He was hooked. "I compared every job I had after that to working at NCAR," he says. "I always wanted to come back."
Today, Jack is manager of NCAR's Design and Fabrication Services (DFS), which includes that very same machine shop. His team of 18 mechanical engineers and instrument makers designs and builds highly specialized tools and equipment for research in the atmospheric sciences. Working closely with researchers who will use the equipment in the field, the group fashions aircraft instrumentation, radars, laboratory equipment, balloon-borne instruments, satellites, ocean-going systems, and more.
Jack's favorite part of the job is brainstorming with researchers who come to the machine shop with everything from hazy visions of the instruments they want to highly detailed drawings they've prepared. "I get involved in the early stages of planning and it's a lot of fun," Jack says. "A scientist has an idea of what he or she wants to accomplish; we figure out how to build that instrument to make it do what it needs to do."

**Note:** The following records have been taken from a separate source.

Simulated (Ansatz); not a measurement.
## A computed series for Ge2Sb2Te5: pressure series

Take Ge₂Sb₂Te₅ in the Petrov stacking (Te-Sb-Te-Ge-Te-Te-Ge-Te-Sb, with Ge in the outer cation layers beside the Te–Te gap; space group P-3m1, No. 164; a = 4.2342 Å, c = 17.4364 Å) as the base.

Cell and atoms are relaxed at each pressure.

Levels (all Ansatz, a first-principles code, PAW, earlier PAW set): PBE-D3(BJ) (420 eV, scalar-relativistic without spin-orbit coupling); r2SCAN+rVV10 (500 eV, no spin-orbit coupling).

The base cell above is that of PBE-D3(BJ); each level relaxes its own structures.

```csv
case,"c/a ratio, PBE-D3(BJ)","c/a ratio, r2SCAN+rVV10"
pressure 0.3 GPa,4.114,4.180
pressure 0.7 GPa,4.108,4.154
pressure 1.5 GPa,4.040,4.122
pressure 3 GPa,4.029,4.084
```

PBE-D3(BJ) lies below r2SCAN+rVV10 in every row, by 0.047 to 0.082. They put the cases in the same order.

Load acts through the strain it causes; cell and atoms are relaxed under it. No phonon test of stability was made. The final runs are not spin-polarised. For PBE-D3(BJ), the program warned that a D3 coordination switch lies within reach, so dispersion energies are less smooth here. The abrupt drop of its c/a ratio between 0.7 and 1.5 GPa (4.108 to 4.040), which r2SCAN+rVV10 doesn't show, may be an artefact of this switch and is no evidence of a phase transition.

The unique demands of the atmospheric sciences put a twist on instrument design. Researchers may mount a device on an airplane, ship, or truck, or they may suspend it from a balloon at 120,000 feet (36,576 meters). It may be exposed to temperatures in the atmosphere as low as –70º Fahrenheit (–57º Celsius), or be required to withstand hurricane-force winds, rotate 360 degrees, create a vacuum, or capture aerosols.
"We've been building instruments for the atmospheric sciences community for 40 years," Jack says. "There aren't many problems we haven't seen in that time."
Another tricky aspect of building instruments for the atmospheric sciences is that often it's not possible to test the instruments before researchers employ them in the field. "We don't get to build a prototype and try it out," Jack says. "We build it and it goes straight into the field."
One of Jack's most recent and memorable efforts has been designing a balloon gondola for the Sunrise project, an international program to observe the Sun's outer surface. The balloon, which is scheduled for launch in 2007, will circle Antarctica for about two weeks approximately 25 miles (40 kilometers) above Earth, more than four times higher than commercial aircraft fly.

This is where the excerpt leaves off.